The magic of these exquisite weaves comes to Mumbai with a month-long exhibition at the Chhatrapati Shivaji Maharaj Vastu Sangrahalaya from December 12. The woven archives, from 23 masterpieces, display the rare Baluchari style from TAPI collection, Surat.

"TAPI, an acronym for Textiles and Art of the People of India, is a tribute to river Tapi, the life force of the textile town of Surat, Gujarat," explains Shilpa Shah, who along with Praful Shah (owners of Garden Vareli) runs this resource centre for design, one of the foremost collections of Indian historic textiles in the country.

Encompassing a wide range of techniques, materials and motifs, the collection houses 14th century styles of cloth, woven, dyed or printed in Gujarat for southeast Asia, painted cottons and embroideries favoured by the western market and pictorial pichhwais. The collection is also particularly rich in rare Kashmiri shawls, 18th and 19th century articles for urban use — floor spreads, sashes and hangings — and Mochi embroidery. Besides, there is a wide range of beautifully-woven cotton jamdanis, silk balucharis, brocades and patolas.

"This was our way of saluting India's ancient textile legacy, which represents the millennia-old ingenuity of our textile processes and artisanal mastery. Even today, the creativity and adaptability of our textile artists make India a treasure house of hand-woven textiles," says Shah, who has herself been collecting rare Balucharis for over two decades.

But aren't Balucharis part of Bengali textile tradition? There was a time when every self-respecting Bengali bride had a Baluchari sari tucked away in her cupboard. Created through a special two-part warp and weft weaving, these silk saris seamlessly meshed each family's heirloom folklore with traditional motifs — borrowed from the epics, religious texts and even local legends. "These luxury textiles are unique in that they employ no zari, achieving their glowing effects through use of indigenous mulberry silk. Unlike any other Indian textile genre, Baluchar designs go beyond the purely decorative."

"They capture a period of political, economic and social transformation, drawing inspiration from the lifestyles (real or imagined) of the native and European elite," Shah, whose exhibition is aptly titled Sahib, Bibi, Nawab: Baluchar Silks of Bengal 1750-1900, adds.

The exhibition will be accompanied by the first major fully-researched publication on Baluchar — Silks of Bengal, authored by Eva-Marie Rakob, Shilpa Shah and Tulsi Vatsal. The richly illustrated catalogue describes how these rare works of art were created, who wove them, who wore them, and why the tradition died. In fact, handloom cognoscenti across the country are awaiting the Baluchar butedar silks exhibition excitedly, considering it is a first of its kind since Lady Ranu Mukherji's exhibition at the Academy of Fine Arts in Kolkata way back in 1961.

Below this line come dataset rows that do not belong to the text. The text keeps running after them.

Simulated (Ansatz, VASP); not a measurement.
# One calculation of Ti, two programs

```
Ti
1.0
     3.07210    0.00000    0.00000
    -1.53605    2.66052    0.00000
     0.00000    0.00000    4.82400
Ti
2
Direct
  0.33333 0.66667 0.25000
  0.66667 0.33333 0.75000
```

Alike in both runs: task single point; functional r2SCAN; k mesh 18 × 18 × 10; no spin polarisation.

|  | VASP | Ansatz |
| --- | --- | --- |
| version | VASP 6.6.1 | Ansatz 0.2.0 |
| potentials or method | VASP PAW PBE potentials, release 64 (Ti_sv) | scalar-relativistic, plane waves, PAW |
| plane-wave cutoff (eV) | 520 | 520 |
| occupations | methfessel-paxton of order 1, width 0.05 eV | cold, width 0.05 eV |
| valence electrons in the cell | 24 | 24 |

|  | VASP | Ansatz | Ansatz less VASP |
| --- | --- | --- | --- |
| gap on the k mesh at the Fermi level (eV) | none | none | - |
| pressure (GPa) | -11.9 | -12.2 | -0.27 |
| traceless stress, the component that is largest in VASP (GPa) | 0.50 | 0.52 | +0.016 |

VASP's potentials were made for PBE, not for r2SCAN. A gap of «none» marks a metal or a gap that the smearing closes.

Nearly 2,000 km away in Kolkata, Professor Nihar Hazra, who has done much research on the issue, explains how Baluchari was woven in a small village called Baluchar in Murshidabad district over two centuries ago. "This is how it got its name. Located in the floodplains where both the Ganges and the topography around her banks keep changing by the year, it fell on bad times. If not for the patronage of Nawab Murshidkuli Khan of Bengal in the 18th century, the craft would have been lost in that bygone era."

"Approached by some weavers in distress, he brought the craft along with them from the region around Dhaka (in what was still undivided Bengal) to Baluchar in Muksusabad (which he later renamed as Murshidabad after himself)," says Hazra.

"The Ganges seemed to be in hot pursuit though. When the angry river once submerged the village, the weavers were forced to move to Bishnupur village in Bankura district," Hazra adds, explaining how Baluchari tradition prospered till the arrival of the British.

"They took back samples to England and tried their best to replicate designs there, but failed. Angered, they began breaking the back of the weaving tradition by preventing access to credit to buy raw materials and looms. The twin blows of the withdrawal of political patronage and mounting financial losses left the craft choking as most weavers were compelled to give up a profession they saw little future in."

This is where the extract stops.